While pursuing his master’s degree at Harvard, Adam Howard ’93 found himself at an elite boys’ school outside Boston. For the previous two months, he had been researching the concept of privilege. Though Howard had a bit of a southern accent, the headmaster had been very accommodating on account of him being a Harvard man. But when he discovered Howard had gone to high school in Bardstown, Ky., everything changed.

He had assumed that if I had gone to Harvard, that I must have gone to an elite high school as well,” Howard recounted. “And this man who had been nice to me for two months turned suspicious immediately. No one would talk to me afterward and, essentially, that ended my research.”

If the headmaster had known Howard’s whole story, he may have been more impressed.

Howard spent much of his childhood in Kentucky basements. After moving from Owenton to Somerset to Bardstown, at 6 years old, he lived in the basement of a church. His father was an itinerant Pentecostal preacher with recurring health problems, and the family had fallen on hard times. When Adam entered the first grade, school administrators shuffled him off to another basement in the school, this one where special ed classes were held.

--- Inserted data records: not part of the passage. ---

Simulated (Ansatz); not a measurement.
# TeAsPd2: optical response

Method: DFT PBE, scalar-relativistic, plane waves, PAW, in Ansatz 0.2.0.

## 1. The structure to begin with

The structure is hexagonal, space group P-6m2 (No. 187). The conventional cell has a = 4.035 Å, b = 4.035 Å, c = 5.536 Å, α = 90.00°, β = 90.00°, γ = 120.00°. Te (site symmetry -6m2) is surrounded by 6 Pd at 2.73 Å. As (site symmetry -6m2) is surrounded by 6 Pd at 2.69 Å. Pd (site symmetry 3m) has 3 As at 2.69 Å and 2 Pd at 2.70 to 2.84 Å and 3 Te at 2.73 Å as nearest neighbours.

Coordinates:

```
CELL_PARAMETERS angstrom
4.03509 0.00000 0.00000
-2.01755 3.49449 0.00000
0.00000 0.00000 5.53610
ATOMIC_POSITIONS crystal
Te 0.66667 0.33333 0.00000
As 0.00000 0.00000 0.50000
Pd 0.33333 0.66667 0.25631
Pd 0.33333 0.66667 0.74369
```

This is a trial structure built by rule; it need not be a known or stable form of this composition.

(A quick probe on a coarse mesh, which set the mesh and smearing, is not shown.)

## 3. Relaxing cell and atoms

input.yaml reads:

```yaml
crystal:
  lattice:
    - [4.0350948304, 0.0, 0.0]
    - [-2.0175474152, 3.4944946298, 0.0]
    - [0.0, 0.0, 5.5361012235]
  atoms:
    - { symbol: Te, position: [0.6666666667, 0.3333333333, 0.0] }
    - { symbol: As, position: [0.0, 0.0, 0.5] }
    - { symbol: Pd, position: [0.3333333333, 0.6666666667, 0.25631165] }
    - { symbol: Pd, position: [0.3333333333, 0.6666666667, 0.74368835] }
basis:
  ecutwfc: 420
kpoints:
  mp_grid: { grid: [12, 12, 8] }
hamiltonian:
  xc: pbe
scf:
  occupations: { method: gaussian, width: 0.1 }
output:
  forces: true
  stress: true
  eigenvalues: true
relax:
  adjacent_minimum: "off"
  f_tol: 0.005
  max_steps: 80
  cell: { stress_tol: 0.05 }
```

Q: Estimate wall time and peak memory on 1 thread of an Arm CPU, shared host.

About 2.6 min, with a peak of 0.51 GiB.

 “They saw this poor kid coming to school who had a speech impediment, and they put me in special ed,” he said. “Once you’re in special ed, it’s very difficult to get out of it because you’re on that track. You just stay there.”

It wasn’t until middle school that a teacher saw something in him others had not. Howard had been labeled unable to learn, but this teacher called a meeting with his parents to tell them he was going to get Adam up to speed.

“He changed my life,” Howard said. “He knew I had been labeled unable to learn because I was from poverty.”

Over the next few years, Howard worked hard to catch up and to be more social. He participated in sports, football and basketball. He figured that, unlike his sister, college was not an option for him, so he planned to join the military. The Army seemed like a good way to escape his impoverished situation.

“I was just learning how to read in the seventh grade,” he said. “I didn’t feel like college was an option, but I was pretty determined to get out of poverty. The military was always seen as a secure option.”

In high school, though, it was another teacher who changed Howard’s life again. She taught business, classes like typing and accounting. Though he wasn’t especially interested in those topics, he was interested in her mentorship and in being a part of the Future Business Leaders of America (FBLA) club, which she had encouraged him to join. By his senior year, Howard became the FBLA president. And when the time came, she suggested Berea College and wrote him a recommendation letter.

“I got a horrible ACT score,” Howard related. “Brenda gave me a good recommendation. I was working, putting in the effort. Even though I didn’t have the academic skills, I had a lot of other skills, the attitude, the disposition, the leadership potential if someone just gave me the opportunity to do it.”

When he was accepted, Howard joined the Army Reserves and enrolled at Berea. He didn’t have much beyond a good story and the potential for an even better one. At Berea, it was more of the same, struggle but eventual success. He nearly dropped out his first year, but sophomore year, he discovered Chaucer, and that was enough to keep him going as he majored in English education.

Howard had tamed his speech impediment and had studied the mythical “Standard American Accent” broadcasters use to tone down the twang in his cadence.

The summer between his fourth year and his student-teaching year, Howard participated in an educational outreach program. There, he met an alumnus of the graduate education program at Harvard, who recommended he consider applying to the program since, as an Appalachian, he would be considered a kind of minority.

“At the time,” he remembered, “I didn’t fully even know about Harvard. I kind of knew it from the movies but I didn’t understand the significance. My education professors got me up to speed about that. So, I went straight from Berea College to Harvard Graduate School of Education.”

Harvard was most certainly a new situation for Howard. He had grown up in rural Kentucky, had gone to public school and to college with people he could relate to because they had grown up in the same disadvantaged world he had.

“At Harvard, I saw incredible privilege that I had never quite seen before. No one was like me. No one was from Kentucky or Appalachia. There were not too many people from low-income backgrounds, so I became very interested in trying to understand all these privileges and advantages that everyone had. That’s why I became a professor and why, for 27 years, I’ve been studying rich people.”

Recently, the Charles A. Dana Professor of Education and chair of Education at Colby College joined the Berea College Alumni Executive  Council and spoke to a group of young men in Berea’s Appalachian Male Initiative to learn about their experiences. These days, Professor Howard is transitioning to a study of male privilege in general, which is the topic of his forthcoming book.

This will be the fifth book by a once illiterate special education kid stuck in the basement.

“My husband Omar and I are leaving everything to Berea College,” Howard said. “Going to Berea was one of the best decisions I’ve ever made in my life.”